He said, however, that although the AI models themselves might not replace the workers, the workers who learn to use AI models effectively might eventually take those jobs.

“I have more faith in humans than that. I really do,” Sarandos said in an interview with The New York Times, when asked about concerns about AI supplanting creators.

“I don’t believe that an A.I. program is going to write a better screenplay than a great writer, or is going to replace a great performance, or that we won’t be able to tell the difference. A.I. is not going to take your job,” Sarandos continued. “The person who uses A.I. well might take your job.”

In a discussion about potential trade-offs of AI and about the future of the technology in creative industries, Sarandos said he was optimistic about its potential.

“I think that A.I. is a natural kind of advancement of things that are happening in the creative space today,” he said, adding that he expects writers, directors and editors to “to use A.I. as a tool to do their jobs better and to do things more efficiently and more effectively.”

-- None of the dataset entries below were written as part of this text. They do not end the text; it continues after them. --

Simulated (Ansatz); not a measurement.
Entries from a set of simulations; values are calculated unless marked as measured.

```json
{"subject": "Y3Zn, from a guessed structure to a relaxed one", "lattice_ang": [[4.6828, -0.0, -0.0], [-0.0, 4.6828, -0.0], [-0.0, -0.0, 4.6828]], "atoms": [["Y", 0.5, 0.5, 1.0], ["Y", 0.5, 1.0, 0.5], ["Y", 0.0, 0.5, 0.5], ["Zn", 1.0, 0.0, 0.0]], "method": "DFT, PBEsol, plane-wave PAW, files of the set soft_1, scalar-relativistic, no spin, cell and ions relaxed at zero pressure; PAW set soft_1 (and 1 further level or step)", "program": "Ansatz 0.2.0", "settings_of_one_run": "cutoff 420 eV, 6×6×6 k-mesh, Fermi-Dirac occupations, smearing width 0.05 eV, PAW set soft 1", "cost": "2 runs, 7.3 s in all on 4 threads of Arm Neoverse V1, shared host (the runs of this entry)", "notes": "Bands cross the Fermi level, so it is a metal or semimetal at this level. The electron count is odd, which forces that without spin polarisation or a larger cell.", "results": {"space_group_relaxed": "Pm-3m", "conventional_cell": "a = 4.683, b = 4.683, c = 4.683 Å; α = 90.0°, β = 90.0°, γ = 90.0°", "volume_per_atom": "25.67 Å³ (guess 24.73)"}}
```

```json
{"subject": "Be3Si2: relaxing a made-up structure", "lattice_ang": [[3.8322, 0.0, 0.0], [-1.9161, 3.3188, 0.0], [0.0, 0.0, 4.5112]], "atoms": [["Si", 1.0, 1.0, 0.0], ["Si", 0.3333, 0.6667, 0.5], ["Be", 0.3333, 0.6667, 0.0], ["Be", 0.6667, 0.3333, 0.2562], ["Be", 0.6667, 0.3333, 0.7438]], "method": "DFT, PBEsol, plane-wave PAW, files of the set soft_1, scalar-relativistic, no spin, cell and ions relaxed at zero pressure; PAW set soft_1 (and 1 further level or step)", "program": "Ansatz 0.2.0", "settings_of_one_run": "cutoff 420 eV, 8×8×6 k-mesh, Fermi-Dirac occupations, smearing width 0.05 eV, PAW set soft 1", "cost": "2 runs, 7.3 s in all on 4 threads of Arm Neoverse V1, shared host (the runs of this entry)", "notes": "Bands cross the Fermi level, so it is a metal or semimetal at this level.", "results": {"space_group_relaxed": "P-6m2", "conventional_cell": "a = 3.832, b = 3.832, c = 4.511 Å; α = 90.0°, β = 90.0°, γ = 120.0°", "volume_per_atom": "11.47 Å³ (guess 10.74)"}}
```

For example, Sarandos said, he hopes AI can grow the field, creating new kinds of content that cannot be produced by humans.

Sarandos compared the potential effect AI could have on the industry to the “gigantic leap from hand-drawn animation to computer-generated animation,” noting, “look how many more people animation employs today than it used to.”

He also noted the resistance the public felt to home video and noted that, for decades, studios wouldn’t license their movies to television.

“So every advancement in technology in entertainment has been fought and then ultimately has turned out to grow the business. I don’t know that this would be any different,” he said.